Train Test Split

Modified on Thu, 14 Sep, 2023 at 1:54 PM

Description

The manipulator provides an easy way to split your dataset into two subsets on which you can train and test your models.

Application

To check your model performance and especially to compare different models you need a dataset none of the models has seen before to make sure your models generalise well. If you did this already outside of the platform you can simply upload and import two separate datasets. If that is not the case you can use this function to split up your dataset into a larger subset which is used to train models and a smaller subset which is used to test model performance and compare models with each other.

Even though the original purpose of this function is to split a dataset into train and test data you can also use it to create a random subset of a dataset for any other purpose (e.g. to create smaller subsets of different sizes to manually create a Learning Curve).

The train test split is not well suited to deal with (time) series data. In these cases refer to How to do a train-test split on time series?

How to use

You first need to assign the dataset to evaluate in the field Data. All other parameter/fields are preset and if you don't want to change them you can directly click Apply.

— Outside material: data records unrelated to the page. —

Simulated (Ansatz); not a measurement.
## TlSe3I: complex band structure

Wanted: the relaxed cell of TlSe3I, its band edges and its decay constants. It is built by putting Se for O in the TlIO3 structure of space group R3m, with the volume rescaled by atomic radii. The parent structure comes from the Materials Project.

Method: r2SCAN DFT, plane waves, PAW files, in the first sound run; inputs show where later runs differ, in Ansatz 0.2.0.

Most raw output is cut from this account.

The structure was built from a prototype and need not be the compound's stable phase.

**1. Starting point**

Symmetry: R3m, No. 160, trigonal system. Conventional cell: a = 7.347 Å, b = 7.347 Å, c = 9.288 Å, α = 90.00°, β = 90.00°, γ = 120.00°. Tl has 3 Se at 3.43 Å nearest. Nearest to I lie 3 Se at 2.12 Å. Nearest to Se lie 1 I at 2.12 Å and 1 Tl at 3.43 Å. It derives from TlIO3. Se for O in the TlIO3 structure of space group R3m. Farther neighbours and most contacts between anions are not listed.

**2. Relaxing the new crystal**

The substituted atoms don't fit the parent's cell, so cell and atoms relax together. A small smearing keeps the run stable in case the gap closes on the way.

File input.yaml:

Train Percentage	This parameter defines the size of the training dataset as percentage of the original dataset. The default value is 80%. Refer to How to choose a good train-test split? for more info on how to choose this parameter.
GroupBy Columns	This field is optional and will only be available if the data selected is tabular (if 3D data is selected, this field will not be available). If one or multiple columns are selected, they will be used to define a list of unique groups (similar to the Group By function), and the train-test split will be performed on this list of groups. Finally, the data from each group will be added to the corresponding set (train or test). See the section below for an example. ⚠️ If groups don’t all have the same length, it is possible that the final train-test split ratio of data points is different from the specified train-test split of groups. A warning will inform the user on what the final split is.
Training data name	The name of the new dataset with the training data. The size of this dataset (i.e. number of rows) is N% of the original dataset as specified by the parameter Train percentage.
Test data name	The name of the new dataset with the test data. The size of this dataset (i.e. number of rows) is (100-N)% of the original dataset as specified by the parameter Train percentage.

Example

Here is an example where the data was split with and without using the group-by option. Using the group-by option preserves groups together. Groups A, B and D are in the train set, and group C is in the test set. Using the normal train-test split will break these groups. Groups A, B and D are spread across train and test sets.

More on this step

The train test split is done randomly. Each time you rerun the train test split the two resulting data sets are different. Moreover, if you load the same data set into a new train test split step the result will be different. If you want to use the same train and test sets, you should do it once and then reuse the same data sets. You might need to export the data sets and import them in other notebooks.